The same thing is true in individual college radio stations. Major changes in a college radio station's philosophy and operation can only occur when the dominant figures of the radio station either graduate or move, making room for newer agents of change to usher in their new agendas.

From the perspective of being an agent of change in your college radio station, obviously you want the old-timers to step aside so that you can have your chance at bat.

And thus it should be with a college radio station. I do believe that college radio stations should remain at all times under the control of the current students participating at the radio station. In other words I think that alumni and community folks should not be those steering the course of the radio station, however I will stress in another essay how very important the presence of alumni and community folks are to a college radio station.

So the plan here is quite simple. You, as a motivated DJ, would like to rise in the ranks of your college radio station to promote creativity in music and programming; ideally, when the upperclassmen graduate, you should have a chance to do so.
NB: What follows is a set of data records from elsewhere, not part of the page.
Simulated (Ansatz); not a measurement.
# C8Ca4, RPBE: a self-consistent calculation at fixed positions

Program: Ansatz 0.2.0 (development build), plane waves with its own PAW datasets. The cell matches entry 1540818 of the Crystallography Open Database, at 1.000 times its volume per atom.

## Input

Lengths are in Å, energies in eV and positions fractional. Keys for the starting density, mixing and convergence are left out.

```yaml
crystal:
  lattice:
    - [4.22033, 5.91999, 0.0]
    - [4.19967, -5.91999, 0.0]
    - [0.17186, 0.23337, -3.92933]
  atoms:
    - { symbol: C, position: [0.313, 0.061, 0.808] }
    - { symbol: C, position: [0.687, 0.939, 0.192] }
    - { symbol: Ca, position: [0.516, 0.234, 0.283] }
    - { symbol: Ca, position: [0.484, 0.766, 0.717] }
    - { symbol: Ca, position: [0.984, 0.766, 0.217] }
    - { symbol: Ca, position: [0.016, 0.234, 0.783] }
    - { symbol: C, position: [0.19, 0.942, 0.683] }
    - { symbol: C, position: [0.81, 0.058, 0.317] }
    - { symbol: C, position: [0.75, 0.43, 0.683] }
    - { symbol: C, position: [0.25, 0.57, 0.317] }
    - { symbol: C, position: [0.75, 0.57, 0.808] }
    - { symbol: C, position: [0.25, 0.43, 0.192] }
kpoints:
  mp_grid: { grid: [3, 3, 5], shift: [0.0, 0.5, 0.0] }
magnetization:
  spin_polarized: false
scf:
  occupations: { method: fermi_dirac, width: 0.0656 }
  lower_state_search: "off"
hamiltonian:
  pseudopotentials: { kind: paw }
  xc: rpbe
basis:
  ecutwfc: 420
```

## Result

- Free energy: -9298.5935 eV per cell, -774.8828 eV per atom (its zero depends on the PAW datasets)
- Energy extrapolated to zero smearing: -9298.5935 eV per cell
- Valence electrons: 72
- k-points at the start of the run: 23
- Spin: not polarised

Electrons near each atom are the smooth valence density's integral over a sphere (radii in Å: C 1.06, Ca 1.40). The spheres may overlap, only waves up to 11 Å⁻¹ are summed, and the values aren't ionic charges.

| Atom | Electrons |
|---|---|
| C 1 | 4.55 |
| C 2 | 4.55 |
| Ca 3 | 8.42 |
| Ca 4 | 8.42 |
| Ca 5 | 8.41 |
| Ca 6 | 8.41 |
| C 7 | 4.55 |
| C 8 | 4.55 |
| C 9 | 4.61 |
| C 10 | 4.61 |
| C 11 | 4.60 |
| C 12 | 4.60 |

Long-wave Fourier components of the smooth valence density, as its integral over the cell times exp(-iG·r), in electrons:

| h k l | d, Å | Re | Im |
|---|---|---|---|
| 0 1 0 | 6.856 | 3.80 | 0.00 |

This begs the question, then of what is to stop another upstart younger than you from wrecking everything you worked for and destroying the creativity ethic of your college radio station? There are two very good answers to this question:

1) The simple superiority of the creativity ethic. If you succeed in getting your college radio station to function on the idea of creativity of music and programming, your station will be so much better that what preceded it that there won't be anything for a younger change agent to do, and if there is, it really will be for the better. This is to say that it would be difficult for a person to get a station and all its personnel to change from something great (what you did) to something lame.

2) DJ training, DJ training, DJ training! It will not be hard to convince trainees the superiority of the creativity ethic in college radio. A thorough training course should introduce and sufficiently 'wow' trainees in to loving what your station is doing and simultaneously enlighten or filter out those always present who want to turn your station into a quasi-commercial format station.